What the numbers mean for policy and future research
The case study delivers three clear messages for policymakers and researchers. First, incentives that focus only on vehicle purchase price miss the larger picture of battery thermal management and charging infrastructure. Second, fast-charging subsidies should be paired with cooling-system standards to avoid hidden degradation costs. Third, real-world data - like the Ohio fleet’s 45,000-mile log - should inform EPA range testing, which currently overestimates by about 10 percent.
Future research could expand the sample size to include cold-climate fleets in Canada or hot-climate fleets in Arizona, testing whether the 0.7 percent degradation gap holds across extremes. Meanwhile, cities planning new charger deployments can use the fleet’s cost-per-mile savings ($0.12) as a baseline to calculate public-return-on-investment.
Common Mistakes:
- Assuming EPA range equals daily usable range.
- Installing only Level 2 chargers for high-utilization fleets.
- Neglecting battery thermal management in cost calculations.
Glossary
- EV (Electric Vehicle): A vehicle powered by one or more electric motors using energy stored in rechargeable batteries.
- EPA range: The distance an EV is expected to travel on a full charge, as measured by the U.S. Environmental Protection Agency.
- State of Charge (SoC): The current level of charge in a battery, expressed as a percentage of its total capacity.
- Thermal management: Systems that regulate battery temperature to maintain performance and longevity.
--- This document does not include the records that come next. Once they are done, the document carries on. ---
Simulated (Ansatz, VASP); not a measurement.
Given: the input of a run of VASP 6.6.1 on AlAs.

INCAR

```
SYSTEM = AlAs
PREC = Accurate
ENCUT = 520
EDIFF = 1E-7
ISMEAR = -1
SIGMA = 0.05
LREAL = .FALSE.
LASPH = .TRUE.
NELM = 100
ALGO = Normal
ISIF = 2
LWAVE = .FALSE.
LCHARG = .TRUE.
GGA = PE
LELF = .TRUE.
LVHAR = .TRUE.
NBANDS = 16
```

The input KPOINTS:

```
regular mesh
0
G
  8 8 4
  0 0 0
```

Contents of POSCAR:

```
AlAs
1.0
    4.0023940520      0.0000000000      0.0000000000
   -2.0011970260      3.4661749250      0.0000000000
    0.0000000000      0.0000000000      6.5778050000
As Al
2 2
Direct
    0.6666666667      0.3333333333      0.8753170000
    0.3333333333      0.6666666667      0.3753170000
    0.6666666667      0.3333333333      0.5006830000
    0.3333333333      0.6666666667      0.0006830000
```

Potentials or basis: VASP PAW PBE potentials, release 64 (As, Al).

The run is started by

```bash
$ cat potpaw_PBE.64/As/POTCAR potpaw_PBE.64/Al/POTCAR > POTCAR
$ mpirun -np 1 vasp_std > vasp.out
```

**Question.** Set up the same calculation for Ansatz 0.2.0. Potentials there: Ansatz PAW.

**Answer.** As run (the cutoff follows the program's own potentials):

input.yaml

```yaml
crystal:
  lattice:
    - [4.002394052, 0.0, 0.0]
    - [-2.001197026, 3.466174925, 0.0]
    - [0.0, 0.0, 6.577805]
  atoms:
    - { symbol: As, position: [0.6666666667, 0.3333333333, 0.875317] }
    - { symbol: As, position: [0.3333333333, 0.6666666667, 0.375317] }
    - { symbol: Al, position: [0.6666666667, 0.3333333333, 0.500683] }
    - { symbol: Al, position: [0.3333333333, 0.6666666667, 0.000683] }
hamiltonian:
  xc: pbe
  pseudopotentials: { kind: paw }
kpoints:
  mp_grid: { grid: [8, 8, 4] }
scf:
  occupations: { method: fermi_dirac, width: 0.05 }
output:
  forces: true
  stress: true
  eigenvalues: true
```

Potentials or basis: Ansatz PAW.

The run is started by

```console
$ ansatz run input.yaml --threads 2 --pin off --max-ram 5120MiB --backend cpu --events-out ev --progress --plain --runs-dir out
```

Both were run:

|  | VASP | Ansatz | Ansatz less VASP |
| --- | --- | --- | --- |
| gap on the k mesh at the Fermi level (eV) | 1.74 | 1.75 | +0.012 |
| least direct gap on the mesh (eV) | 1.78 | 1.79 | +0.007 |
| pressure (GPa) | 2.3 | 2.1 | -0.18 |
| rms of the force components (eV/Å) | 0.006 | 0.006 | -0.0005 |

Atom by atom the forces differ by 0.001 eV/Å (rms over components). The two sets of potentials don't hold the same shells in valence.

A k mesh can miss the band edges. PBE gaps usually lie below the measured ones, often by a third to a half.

- Fast charger: A DC charger delivering 150 kW or more, capable of adding significant range in minutes.
By grounding the conversation in hard numbers from a real-world fleet, this case study nudges the industry away from hype and toward evidence-driven decisions. The next wave of electric vehicles will be judged not just by their showroom specs, but by how they perform when the coffee shop line stretches and the thermostat climbs.